The Cardinals are giving rival organizations the sense that they’ll consider trading a young outfielder or even talented righty Carlos Martinez this summer, according to Ken Rosenthal of The Athletic. In particular, Rosenthal’s source cites Tyler O’Neill and Lane Thomas as potential outfield trade pieces for the Cards. The note comes in the course of a broader column (subscription link) on some key questions for the upcoming trade deadline.
It’s a bit difficult to parse this news. O’Neill and Thomas have each seen MLB action this year, though only the former has spent enough time in the majors to tell us much. O’Neill faces long-term questions about his on-base ability, but has been plenty productive (.269/.313/.505) in 224 total plate appearances at the game’s highest level. Thomas hasn’t quite followed up on his strong ’18 output in the upper minors, but he’s seen as a legitimate prospect with at least fourth-outfielder potential.
There are arguments to be made that both of these players ought to be seen as important future pieces for the Cards. Marcell Ozuna is headed for free agency (and presently sidelined with injury), Jose Martinez hasn’t hit enough to make up for his awful outfield glovework, and Harrison Bader has taken a big step back this season. Dexter Fowler has bounced back but still isn’t quite worth his contract. Of course, the St. Louis organization has cycled through quite a few outfield pieces in recent years, having dealt away prime, cost-controlled seasons of players such as Tommy Pham, Stephen Piscotty, and Randal Grichuk.
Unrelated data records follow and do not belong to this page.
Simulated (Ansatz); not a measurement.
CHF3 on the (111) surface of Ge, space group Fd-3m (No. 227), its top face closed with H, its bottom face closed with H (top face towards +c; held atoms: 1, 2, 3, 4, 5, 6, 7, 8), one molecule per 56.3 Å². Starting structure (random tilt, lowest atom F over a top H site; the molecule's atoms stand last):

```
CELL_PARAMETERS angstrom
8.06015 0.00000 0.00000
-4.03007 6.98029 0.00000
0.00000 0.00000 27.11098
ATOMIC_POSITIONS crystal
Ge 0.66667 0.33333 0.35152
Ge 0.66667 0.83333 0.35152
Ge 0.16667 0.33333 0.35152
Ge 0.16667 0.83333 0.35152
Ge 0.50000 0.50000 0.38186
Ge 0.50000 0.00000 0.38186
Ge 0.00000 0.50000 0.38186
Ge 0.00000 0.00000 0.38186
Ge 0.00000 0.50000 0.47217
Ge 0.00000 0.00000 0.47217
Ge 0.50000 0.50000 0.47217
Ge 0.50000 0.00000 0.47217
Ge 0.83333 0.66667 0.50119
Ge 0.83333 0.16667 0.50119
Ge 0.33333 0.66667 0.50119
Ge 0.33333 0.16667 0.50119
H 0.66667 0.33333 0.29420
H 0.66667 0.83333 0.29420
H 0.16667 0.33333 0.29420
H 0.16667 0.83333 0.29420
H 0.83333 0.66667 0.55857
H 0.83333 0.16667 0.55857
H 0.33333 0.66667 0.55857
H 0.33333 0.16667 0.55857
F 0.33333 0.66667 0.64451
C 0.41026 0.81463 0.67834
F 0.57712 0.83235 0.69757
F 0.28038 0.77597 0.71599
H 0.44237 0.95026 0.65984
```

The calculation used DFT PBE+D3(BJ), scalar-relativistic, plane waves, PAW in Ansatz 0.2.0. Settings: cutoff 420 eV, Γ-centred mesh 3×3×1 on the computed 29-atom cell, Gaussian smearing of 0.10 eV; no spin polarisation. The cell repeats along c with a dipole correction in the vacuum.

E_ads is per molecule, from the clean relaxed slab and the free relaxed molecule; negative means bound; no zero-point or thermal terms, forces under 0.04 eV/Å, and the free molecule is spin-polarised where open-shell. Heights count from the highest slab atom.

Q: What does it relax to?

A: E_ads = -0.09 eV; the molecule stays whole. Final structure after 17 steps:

It’s even harder to gauge the team’s thinking with regard to Martinez. The saga has continued for the hurler even as he has produced excellent results when healthy, no matter in what capacity. He’s through 20 2/3 innings of 2.18 ERA ball as a reliever this year, with 9.6 K/9 against 3.0 BB/9 and a hefty 63.3% groundball rate. While he’s not a particularly cheap player, especially if viewed as a reliever, Martinez’s contract is hardly worrisome for a 27-year-old with his ability level and track record. He’s due $11.5MM this year along with the ensuing two seasons before a pair of club options become available. That’d be a bargain if Martinez can get back to being a quality rotation piece, and not a bad rate if he carves out a new role as a quality back-end reliever.
Generally, it seems each of these three players fits the needs of the St. Louis organization. Unless the club prefers to pick up a better but lesser-controlled outfielder, or shave Martinez’s contract obligations while he’s in a stable place in terms of health and performance, it’s not immediately obvious why any would be dangled in particular.
Notably, we still haven’t heard a definitive statement or report on the Cardinals’ plans for attacking the trade deadline. The club has not strayed too far from the lead in the NL Central, but it also hasn’t moved out of the orbit of an approximately .500 record. As things stand entering play today, the Red Birds are two games over even and an equal number back of the division-leading Cubs. One might think that the St. Louis organization’s postseason drought makes it a win-now buyer, but it’s also arguable that the club shouldn’t overvalue its competitive position and should act in a restrained manner — or, perhaps, target only assets that will also deliver future value.
If the club’s general stance is unclear, it’s also debatable which areas of the roster are most susceptible of improvement. You could certainly make a case for one or more big bats. Frankly, there’s probably room in either the infield or the outfield. It’s equally arguable that a high-end starter should be a priority. The relief unit has some nice pieces, but what bullpen couldn’t stand to be upgraded — especially with a high-leverage arm?